World-wide, the issue of performing rights over songs created by songwriters has been a matter of litigation. It is however an established principle in most societies that owners of copyrighted material retain the right to profit from their intellectual property.
Performing rights societies are given the mandate to administer that right on behalf of the authors and composers. This administration entails the issuing of licenses and collection of royalties to and from would be users of members’ works by third parties. In Zimbabwe, the Zimbabwe Musicians Rights Association carries this mantle. The organisation represents artistes alive and deceased the ilk of Tuku, Andy Brown, Macheso, Shingisai Suluma (President Robert Mugabe’s favourite gospel singer) and Jah Prayzer.
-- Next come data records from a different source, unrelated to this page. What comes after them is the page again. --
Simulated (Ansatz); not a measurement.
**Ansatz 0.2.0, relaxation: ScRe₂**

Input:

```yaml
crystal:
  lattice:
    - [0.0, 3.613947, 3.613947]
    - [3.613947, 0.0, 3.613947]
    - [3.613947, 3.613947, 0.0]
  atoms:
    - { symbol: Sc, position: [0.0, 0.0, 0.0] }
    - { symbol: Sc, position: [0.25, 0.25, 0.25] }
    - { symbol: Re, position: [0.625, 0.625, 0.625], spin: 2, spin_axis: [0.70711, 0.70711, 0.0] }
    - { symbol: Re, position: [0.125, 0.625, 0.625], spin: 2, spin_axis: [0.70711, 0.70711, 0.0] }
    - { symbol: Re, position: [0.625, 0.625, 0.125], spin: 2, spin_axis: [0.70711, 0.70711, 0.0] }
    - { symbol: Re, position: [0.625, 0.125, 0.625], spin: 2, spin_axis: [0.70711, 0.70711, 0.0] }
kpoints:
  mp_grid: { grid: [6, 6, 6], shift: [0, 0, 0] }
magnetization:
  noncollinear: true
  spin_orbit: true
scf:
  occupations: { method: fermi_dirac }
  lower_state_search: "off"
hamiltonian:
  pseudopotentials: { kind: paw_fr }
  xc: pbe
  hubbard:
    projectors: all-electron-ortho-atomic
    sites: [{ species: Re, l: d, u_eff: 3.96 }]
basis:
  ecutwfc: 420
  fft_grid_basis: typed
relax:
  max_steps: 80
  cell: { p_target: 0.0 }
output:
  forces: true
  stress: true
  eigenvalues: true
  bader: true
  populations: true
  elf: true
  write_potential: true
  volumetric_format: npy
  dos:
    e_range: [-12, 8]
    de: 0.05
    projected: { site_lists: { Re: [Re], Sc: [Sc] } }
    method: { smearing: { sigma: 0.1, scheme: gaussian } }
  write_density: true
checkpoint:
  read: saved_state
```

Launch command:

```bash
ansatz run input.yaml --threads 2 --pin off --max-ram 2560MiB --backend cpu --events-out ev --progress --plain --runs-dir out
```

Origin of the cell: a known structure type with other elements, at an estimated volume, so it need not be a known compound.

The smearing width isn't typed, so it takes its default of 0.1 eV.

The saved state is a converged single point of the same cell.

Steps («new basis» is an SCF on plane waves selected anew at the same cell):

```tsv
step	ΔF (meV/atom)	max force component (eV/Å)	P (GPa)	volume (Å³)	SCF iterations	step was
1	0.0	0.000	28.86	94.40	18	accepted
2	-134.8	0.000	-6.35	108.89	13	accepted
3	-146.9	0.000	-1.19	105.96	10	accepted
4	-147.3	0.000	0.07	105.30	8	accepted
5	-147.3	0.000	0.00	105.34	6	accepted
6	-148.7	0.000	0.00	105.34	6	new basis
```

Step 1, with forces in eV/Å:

In my hands are copies of the judgment and payment plans signed by both Zimbabwe Music Rights Association (ZIMURA) and the Zimbabwe Broadcasting Corporation (ZBC) (Pvt) Ltd. The matter of ZBC’s liability is now a settled one. They are liable to pay over US$700 000 which is the judgment award plus interests and costs. This amount should never have escalated to that much. It should have been a simple matter of lawyers drafting payment plans and sparing the courts from frivolities. The right of authors and composers to exploit their intellectual property profitably should be clear even to simpletons and to novice law students such as this writer. Especially in such a case where there was a  pre-existing agreement between the litigants that certified and specified obligations. “My brother this is a victory (the dismissed appeal and payment agreement) that we have been crying for. Ours is the hunger and anguish we feel when we hear that executives at ZBC are buying and driving posh cars at our expense,” spoke an artist based in Bulawayo on condition of anonymity at the time of the release of the judgment outcome to members .
Now, copyright holders in the country who may have been gleefully awaiting pay day twiddling their thumbs may have to wait a bit longer as ZBC appears to carry on with impunity in open defiance of a court order and in breach of their own judgment debtor payment plan. The due date for payment of the first tranche of  US$100 000 plus interest of over US$5 000 for March and April according to the judgment debtor’s (ZBC) payment plan was April 29, 2013. “The director cannot take the call as she is not in right now and she will comment,” said a Mr Makombe who is the head of licensing at ZIMURA when contacted for comment over the issue. Pressed on the way forward for the organisation Makombe could only say, “We will have to engage our lawyers on the way forward.”
Broadcasting stations such as ZBC must accept that their programming is heavily reliant on the works of songwriters whose music is daily churned out through the airwaves. Their programming attracts the advertisers who bring in money to their coffers. They charge clients for their services. In turn, performing rights management associations such as ZIMURA must be paid in order to pay their members. It is and should be a sweet enough deal for all concerned. It is befuddling for ZBC to have pussy footed around this issue for as long as they have. This is how the capitalist system works – you pay for services rendered to you as per agreement. Except that the radio stations occasionally play truant and begrudge the holders of copyrighted works their dues.
The Zimbabwe Music Rights Association’s victory in the High Court and in the subsequent appeal by ZBC against the award of the contested sum of money with costs of over US$700 000 to member songwriters, serves a powerful             warning to other fledgling broadcasters and individuals that the law will no longer brook the         preceding nonsense where struggling artistes were being robbed with impunity of the just reward for their works. Star FM and ZiFM are the latest additions to the market. Of course the judgment has laid a precedent that makes it imperative for these new players to toe the proverbial line.
 At the time of going to press it was not yet clear from either side that ZBC had made good on its own signed judgment debtor payment plan. It is difficult to see how ZBC hopes to escape its liability, if at all that is its wish. The organisation must either pay or the sheriff will have to have his way.